There is plenty of advice out there on how to search for your perfect job, how to write to a killer CV and how to nail that interview.

What some experts fail to notice is that for every new appointment there has to be a resignation.

A typically ambitious young professional could switch jobs regularly as they steadily climb the ladder of success. That’s a lot of resignations!

Is it possible to resign badly and does it actually matter if you do? Surely, it’s all about your new job and your new employer? Or is it? Learning to resign well is a skill that you need to acquire along with teamwork and communication. Your old team will not necessarily be that happy that you are leaving. They may draw the line at tears and begging you to stay but that does not mean that they are not feeling a little disappointed and let-down. On the other hand, no matter how irreplaceable you think you are, they will manage to get along without you.

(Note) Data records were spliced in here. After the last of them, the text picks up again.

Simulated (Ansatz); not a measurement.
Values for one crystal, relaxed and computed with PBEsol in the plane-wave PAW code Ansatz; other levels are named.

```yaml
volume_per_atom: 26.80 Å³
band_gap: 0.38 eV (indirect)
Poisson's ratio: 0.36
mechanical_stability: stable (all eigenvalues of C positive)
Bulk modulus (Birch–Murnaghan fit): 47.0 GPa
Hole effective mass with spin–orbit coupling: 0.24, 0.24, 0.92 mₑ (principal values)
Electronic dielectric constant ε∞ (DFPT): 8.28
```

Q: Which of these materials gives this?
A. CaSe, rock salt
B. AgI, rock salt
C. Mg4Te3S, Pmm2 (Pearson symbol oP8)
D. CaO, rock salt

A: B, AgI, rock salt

Even if you are very unhappy with your team and loathe your boss, it is essential that you handle the resignation process with tact and professionalism and that you follow the accepted conventions. It can be a very small world and slamming the door on the way out will do you no good in the long run. The last thing you need is a reputation for being unprofessional and you never know when you will need a reference.

Here are the top 10 ways in which you can resign with style and maintain the goodwill of your former employer.

1. Make sure you are 100% certain about resigning

Changing your mind about resigning is a bad move. You will lose credibility and appear unable to make key decisions. Once you have handed over that letter of resignation, the process of finding your replacement will start and this can be impossible to halt or reverse. Think it through very carefully before you act. It can be helpful to write down your list of reasons for leaving and talk it through with an independent person that you trust.

2. Have another job to go to

You may have pressing reasons to get out of your current job as quickly as possible but it is usually preferable to have another job to go to. The obvious reason for this is a financial one. It could take a long time to find another job this and will have a detrimental effect on your personal finances. You will feel under huge pressure to find employment and may rush into a job that is not right for you. Also consider that any prospective employers will want to know why you are unemployed. Employed candidates are more attractive to new employers than unemployed ones. It will be easier for you to convince them that you want that particular job rather than being desperate for any sort of employment.

3. Don’t slack off whilst job hunting

It is a huge mistake to take your foot off the pedal with your current job whilst you hunt for another. It’s an even bigger mistake to think that no one will notice! It is perfectly possible to maintain your high standards, get on with your boss and work colleagues and look for another job at the same time. You may feel as though you’re leading a double life but hopefully it will not be for long.

4. Inform your current employer early on

Once you have made your decision to accept your new job, ask your line manager if you can have a chat with them. A Friday afternoon is a perfect time to do this so it will sink in over the weekend. It is polite to inform them verbally before you submit your formal resignation letter.

5. Prepare what you are going to say

Decide, in advance, what you are going to say during your informal chat with your line manager and during subsequent conversations with colleagues. Honesty may not always be the best policy! Telling everyone that you hate them and that you can’t wait to get away may well be the truth but is not the most professional approach. Instead, have a few stock phrases about this being a positive move for you, about building on your experiences and about finding new challenges.

6. Avoid confrontation

It is possible that your boss will not be pleased about your decision and may try to persuade you to stay. Remain calm, adopt a neutral tone and bring the meeting to an end.

7. Submit a formal resignation letter

You are required to submit a formal resignation letter addressed to your employer. It must include your full name, department and job title. It must clearly state that you are giving notice to leave and the date on which you are doing so. Keep it short and to the point. It must be signed and dated.

8. Don’t get drawn into negotiations about a counter-offer

Some bosses may offer incentives to make you stay. It is almost always a mistake to enter into negotiations. The reasons that you wanted to leave will be unchanged. If you stay, you are likely to feel frustrated and the promises made to you may not even be honoured.

9. Work your full notice period

This is often more for your employer’s benefit than yours but it will mean that you leave on good terms. During that time, you can help with a smooth transition to your replacement and ensure that on-going projects are not jeopardised by your departure. It ensures that you leave a positive reputation that will follow you into your new role.

10. Agree to an exit interview

Not all employers offer an exit interview but if you are offered one it is important that you attend. Use it as an opportunity to give constructive feedback on how things could be improved.